With birthday cake and a few tales of a difficult gestation, Sandy Springs Rotarians and city officials on Dec. 3 celebrated Sandy Springs’ seventh birthday.
Mayor Eva Galambos, City Manager John McDonough and city consultant Oliver Porter, who helped create the fledgling city in 2005, took part in a panel discussion that featured stories of how the city came to be — or, as Porter put it, “the seventh anniversary of something that was almost impossible to do.”
“Seven years. It seems like yesterday to me,” Porter said. “And it seems, I’m sure, like a lifetime for Eva and John.”
The city “started in my living room, with a few people who were upset, mostly about zoning,” Galambos said.
They quickly ran into opposition in the state Legislature, where Fulton County lawmakers opposed the creation of a new city so close to Atlanta. “We faced a coalition of the rural Democrats and the black caucus that kept [the late House of Representatives] Speaker Tom Murphy in power,” she said.

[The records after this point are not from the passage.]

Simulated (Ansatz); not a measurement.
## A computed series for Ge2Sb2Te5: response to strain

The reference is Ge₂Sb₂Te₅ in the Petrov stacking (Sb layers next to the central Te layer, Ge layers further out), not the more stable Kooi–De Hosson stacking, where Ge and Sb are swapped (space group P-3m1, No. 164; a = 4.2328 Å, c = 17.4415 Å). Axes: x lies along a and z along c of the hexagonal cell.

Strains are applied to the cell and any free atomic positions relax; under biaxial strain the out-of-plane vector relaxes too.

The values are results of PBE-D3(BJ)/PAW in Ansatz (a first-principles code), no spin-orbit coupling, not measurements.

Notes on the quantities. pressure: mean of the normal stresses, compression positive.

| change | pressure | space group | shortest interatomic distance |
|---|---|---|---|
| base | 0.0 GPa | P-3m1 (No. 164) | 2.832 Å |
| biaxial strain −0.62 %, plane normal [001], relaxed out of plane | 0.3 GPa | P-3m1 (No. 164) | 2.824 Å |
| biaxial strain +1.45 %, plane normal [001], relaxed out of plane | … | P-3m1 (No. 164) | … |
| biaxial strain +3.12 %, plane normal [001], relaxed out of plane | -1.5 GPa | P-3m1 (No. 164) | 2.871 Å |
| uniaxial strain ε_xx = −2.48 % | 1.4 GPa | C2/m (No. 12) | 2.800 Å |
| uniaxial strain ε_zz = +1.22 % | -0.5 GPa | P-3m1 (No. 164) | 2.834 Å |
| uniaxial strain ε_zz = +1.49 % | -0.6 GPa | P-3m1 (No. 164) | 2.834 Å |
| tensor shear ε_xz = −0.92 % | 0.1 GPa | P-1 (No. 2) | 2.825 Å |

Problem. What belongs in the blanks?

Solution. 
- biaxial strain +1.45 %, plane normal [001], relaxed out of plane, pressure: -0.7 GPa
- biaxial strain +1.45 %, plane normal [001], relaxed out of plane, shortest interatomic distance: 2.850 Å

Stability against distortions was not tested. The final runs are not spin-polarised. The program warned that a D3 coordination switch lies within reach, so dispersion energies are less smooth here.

Proposals to allow the creation of Sandy Springs were repeatedly rebuffed, she said. “When the bill came up for a vote,” she said, “you have never seen such an exodus to the men’s room.”
At one point, she said, lawmakers considered using a forgotten charter for a nearby city called Chattahoochee Plantation as a way to start Sandy Springs. “It would have been called ‘Sandyhoochee’ or ‘Chatty Springs,’” she said.
But that, too, couldn’t get the votes it needed for approval in the Legislature.
The logjam broke only when Republicans took over the state government, including the House, she said.
When approved by the voters in 2005, Sandy Springs was the first city created in Georgia in nearly a half century, Porter said. In the years since, six other cities have been created, including Dunwoody about four years ago and Brookhaven this year. “We’ve been blessed in Georgia with a number of new cities,” Porter said, and each has been able to learn from the organization efforts of the others that came earlier.
But Sandy Springs residents had no model for how to get the city up and running. “We were like the dog that caught the train,” Porter said. “We had it, but what do we do with it?”
Porter became interim city manager. Dozens of residents joined citizen task forces to try to work out what needed to be done when the city opened for business Dec. 1, 2005.
Because of the speed required to set up the new city, leaders decided to try using private companies to provide many city services. Other new Georgia cities have followed suit.
“Sandy Springs is known around the world now. The ‘Sandy Springs model’ is a generic term now,” Porter said.